Michael Wyetzner of Michielli + Wyetzner Architects spoke to Architectural Digest about the historical evolution of diners and how they became synonymous with American culture. He also reflects back at relatively recent American architectural history to explain why they look the way they do today.
A cornerstone of American dining culture, their distinctive style has been emulated around the world making them a popular salute to the USA. Michael provides an expert look into the history behind their design evolution from the 1920s through to the 1960s and explains why all diners came to look like that.
He notes that it is the mashup of several different eras and modes of transportation that makes the classic retro diner what it is today.

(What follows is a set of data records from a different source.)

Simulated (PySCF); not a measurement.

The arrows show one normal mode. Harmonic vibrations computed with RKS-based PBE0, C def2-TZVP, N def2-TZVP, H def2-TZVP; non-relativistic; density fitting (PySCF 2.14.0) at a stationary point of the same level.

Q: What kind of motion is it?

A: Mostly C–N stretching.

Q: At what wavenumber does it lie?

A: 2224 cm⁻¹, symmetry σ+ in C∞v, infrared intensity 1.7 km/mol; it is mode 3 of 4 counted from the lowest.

So today, when we see a retro diner, and we think of it as a specific time in the 1950s, it’s really an amalgam of architecture from the 1920s based on the train, the 1950s based on the car, the 1960s based on space travel. And it’s sort of this mashup altogether of all those eras. So to eat in a diner is to experience an expression of some of the best parts of our shared history,
Wyetzner also appreciates what the diner has to offer in terms of comfort.
What I love about diners is that familiar menu. They all serve the same stuff. Breakfast and hamburgers. I mean, that’s basically it. Throughout the entire country. And there’s something so comforting that you could go to a diner anywhere across the US and know what’s gonna be on the menu.